Russiagate: A Reply to Marxist Friends

Many of my Marxist friends are deeply put off by Russiagate. Best I can tell, their argument runs along the following lines:

  1. Claims, largely advanced by liberals, corporate Democrats and for-profit media outlets, that “Russia interfered in our elections” are overstated. Conjecture and assumption often pass for established fact, and allegations are either unsubstantiated by credible evidence or have not been scrutinized by an independent body.
  2. Such claims are nationalist and xenophobic, pitting one crony capitalist state against another and undermining the potential for anti-capitalist solidarity between Russians and Americans. Marxists oppose nationalism in all its (typically militant) forms in favor of the global emancipation of the working class.
  3. Such claims disingenuously if not cynically assert that Russian interference undermined “our democracy,” when in fact this democracy has always been a sham. Putin did not create our racist, sexist, plutocratic Constitution. He does not control American corporate-sponsored media, let alone the oligopoly of Google, Facebook and Twitter. He did not create the social divisions that have defined life in America since before its bourgeoisie revolted against the English crown to protect its slavery-based wealth from taxation.
  4. Such claims are baldly hypocritical, since the US has repeatedly deployed its intelligence services to corrupt, undermine and overthrow democratically-elected governments in every part of the world.
  5. For these reasons, Russiagate is either a fictional construct or a convenient distraction, excusing political malfeasance and serving the interests of “centrist” bourgeois technocrats complicit with capitalist domination.

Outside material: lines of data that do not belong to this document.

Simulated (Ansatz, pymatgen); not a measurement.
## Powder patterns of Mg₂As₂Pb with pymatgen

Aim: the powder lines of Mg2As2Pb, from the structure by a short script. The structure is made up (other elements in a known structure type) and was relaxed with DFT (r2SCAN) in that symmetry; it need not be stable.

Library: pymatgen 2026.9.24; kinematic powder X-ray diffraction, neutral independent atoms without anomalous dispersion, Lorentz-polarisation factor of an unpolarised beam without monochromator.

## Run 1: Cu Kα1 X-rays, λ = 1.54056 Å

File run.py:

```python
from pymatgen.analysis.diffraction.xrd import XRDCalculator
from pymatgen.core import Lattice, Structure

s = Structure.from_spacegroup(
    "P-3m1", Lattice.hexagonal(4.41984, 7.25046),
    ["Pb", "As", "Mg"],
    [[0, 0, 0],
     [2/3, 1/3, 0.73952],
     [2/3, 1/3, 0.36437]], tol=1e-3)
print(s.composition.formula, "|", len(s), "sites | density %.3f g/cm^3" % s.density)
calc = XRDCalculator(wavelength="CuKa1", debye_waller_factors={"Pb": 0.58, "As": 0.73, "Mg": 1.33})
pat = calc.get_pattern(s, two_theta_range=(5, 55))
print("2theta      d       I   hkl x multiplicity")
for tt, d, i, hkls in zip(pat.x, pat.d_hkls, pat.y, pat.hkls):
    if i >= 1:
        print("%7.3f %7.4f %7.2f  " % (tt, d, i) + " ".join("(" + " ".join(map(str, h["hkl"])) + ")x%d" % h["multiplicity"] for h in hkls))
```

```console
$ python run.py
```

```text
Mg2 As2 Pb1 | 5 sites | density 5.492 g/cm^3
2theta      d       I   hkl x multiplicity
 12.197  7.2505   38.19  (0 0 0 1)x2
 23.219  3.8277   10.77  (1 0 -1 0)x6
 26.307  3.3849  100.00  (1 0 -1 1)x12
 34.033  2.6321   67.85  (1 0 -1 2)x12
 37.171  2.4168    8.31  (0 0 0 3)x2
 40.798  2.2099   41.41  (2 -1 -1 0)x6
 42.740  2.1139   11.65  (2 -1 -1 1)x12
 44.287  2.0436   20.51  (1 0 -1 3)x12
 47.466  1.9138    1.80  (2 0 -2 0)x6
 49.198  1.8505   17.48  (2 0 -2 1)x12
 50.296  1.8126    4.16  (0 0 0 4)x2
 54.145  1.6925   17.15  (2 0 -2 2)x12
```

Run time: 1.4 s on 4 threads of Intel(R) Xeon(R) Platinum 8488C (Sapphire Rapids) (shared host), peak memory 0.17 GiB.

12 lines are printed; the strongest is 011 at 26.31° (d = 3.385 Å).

I hope and believe that this is the “steel-man” reconstruction of the argument, and one that should be taken seriously. Because it’s wrong. Here is why:

  1. If the claims are largely unsupported, the rest of the argument is a red herring. If there was no interference, there is no decision to make about how to respond to it. Insofar as the Marxist argument relies on the notion that interference did not take place, it is indulging in kettle logic. In fact, it indulges in this logic the moment it demands that evidence be submitted for independent review, since the rest of the argument makes this call itself pointless.

As it happens, the evidence of interference amassed and made public to date is voluminous and effectively beyond dispute. It has come from a wide variety of sources, including journalists from several countries, public documents, multiple witnesses, and the Trump circus itself; it has been amply corroborated and verified; and it has from the start far exceeded the purview of state authorities. Dismissing it out of hand by casting aspersions on its sources is a sign of desperation, not serious critical analysis.

  1. It is certainly true that the “us vs. Russia” frame can and sometimes does smack of xenophobia that lends aid and comfort to reactionaries. But this risk is also overstated. Much of the time, it is Putin who is blamed by name; when Russia is invoked, it is mostly as a synonym for the Putin regime, not the people he rules. It is quite common for journalists and pundits covering the story to make the distinction explicit, especially since many of them and their sources have close personal and professional ties to Russia and Russians. Even the intelligence professionals are often surprisingly cautious in singling out Putin and his cronies while indemnifying Russian citizens. So while the framing itself is certainly ill-advised, it hardly stokes nationalist sentiments in the way imagined by the Marxist critics. Americans concerned about Putin’s actions are not worried about invading hordes of ex-communists; they’re worried about being able to elect their own representatives.

As for solidarity, one might credibly turn the tables: where was this much-ballyhooed solidarity before 2016? Would it not be an expression of solidarity to aid anti-Putin forces in Russia, even if they are not themselves Marxist in orientation, or should all non-Marxist emancipatory projects be dismissed as delusional and pointless? Have Russian Marxists sought to make common cause with their American comrades? Putin is genuinely popular at home, and the anti-Putin elements in Russia have evinced precious little interest in such collaboration. And have not millions of Russians expressed and practiced a virulent form of ethno-nationalism for centuries? The US surely facilitated the rise of oligarchy in Russia, but it did not introduce xenophobia there.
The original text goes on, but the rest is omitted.